OTTAWA -- Iron Man Canuck may be appearing soon at a theatre near you.
The Defence Department posted a contract tender Monday asking companies for proposals for high-tech body suits that could help Canadian soldiers carry bigger loads into battle.
"One of the key challenges faced by soldiers today is the large weight they must carry," says the notice.
Soldiers have been beasts of burden since the early days of the Roman legions, when the legionaries fighting under Gaius Marius laughingly called themselves Marius's mules.
Soldiers in the field today regularly tote loads of 45 kilograms, including water, rations and ammunition.
"A soldier carrying a large pack on their back will be limited in terms of speed and endurance. . . . Exoskeletons and other mobility devices may offer alternative solutions to the important problem of reducing load burden for the soldier of tomorrow," the posting added.
The contract, worth up to $204,000, is to be awarded in June and could include creation of a prototype and demonstration suit. The work is set to run until Jan. 31, 2011.
A spokeswoman for the military said the Dartmouth, N.S., scientific group ordering the research would not comment until after a contract has been awarded.
"They're . . . in the early stage (and) they don't really have any details that would be of any value to share," said Bobbi Jo Bradley. "They're not sure which direction it will take."
Exoskeletons and similar body-armour have been the stuff of science fiction for decades and have been under study by the U.S. military since at least the 1960s.
But in early 2001, the U.S. Defence Advanced Research Projects Agency began concentrated work on producing a working version, earmarking US $50 million for the project.
The Pentagon agency eventually awarded a contract to Sarcos, a Salt Lake City, Utah, company now owned by Raytheon, that produced a test version this year - not unlike the Iron Man suit of the blockbuster film that opened last weekend. Known as the XOS Exoskeleton, it uses a single engine and hydraulics to assist movement.
A spokesperson for Sarcos was not immediately available for comment. But an official who's in charge of the military program said a prototype worked well.
"I sort of felt like The Hulk and I'm a skinny guy," John Main told a media outlet last fall. "I wore a 100-pound weight on my back and it felt like I was carrying nothing like that amount."

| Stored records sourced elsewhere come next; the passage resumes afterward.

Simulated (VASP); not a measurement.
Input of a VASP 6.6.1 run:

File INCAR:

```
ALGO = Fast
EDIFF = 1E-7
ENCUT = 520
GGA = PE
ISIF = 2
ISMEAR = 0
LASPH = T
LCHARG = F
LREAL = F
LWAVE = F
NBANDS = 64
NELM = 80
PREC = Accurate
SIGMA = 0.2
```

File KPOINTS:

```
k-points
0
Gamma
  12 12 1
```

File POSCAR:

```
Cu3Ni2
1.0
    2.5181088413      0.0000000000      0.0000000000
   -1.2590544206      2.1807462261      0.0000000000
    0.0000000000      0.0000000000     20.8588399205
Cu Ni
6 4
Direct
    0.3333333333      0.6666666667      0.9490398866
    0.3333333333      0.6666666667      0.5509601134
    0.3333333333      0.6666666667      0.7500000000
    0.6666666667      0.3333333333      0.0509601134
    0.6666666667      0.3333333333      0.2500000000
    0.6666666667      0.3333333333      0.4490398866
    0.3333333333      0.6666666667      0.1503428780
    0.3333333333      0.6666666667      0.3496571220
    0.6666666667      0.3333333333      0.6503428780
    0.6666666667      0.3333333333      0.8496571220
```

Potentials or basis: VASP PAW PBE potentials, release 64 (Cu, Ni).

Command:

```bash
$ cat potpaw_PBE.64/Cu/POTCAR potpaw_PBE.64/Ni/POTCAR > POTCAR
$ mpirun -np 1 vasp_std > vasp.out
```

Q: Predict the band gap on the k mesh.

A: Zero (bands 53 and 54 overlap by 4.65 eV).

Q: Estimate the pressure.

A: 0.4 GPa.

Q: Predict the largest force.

The Canadian military has struggled for years to find a balance between the high-tech gear that's rapidly becoming available and the ability of its soldiers to actually carry the equipment in the field.
In recent years, for example, National Defence has ordered research on the neck strain caused by helmets weighed down with night-vision goggles.
Military researchers have set aside as much as $310 million for a so-called "integrated soldier system" that would, for example, connect radios, digital maps,, night-vision goggles and range-finding laser binoculars into a single system.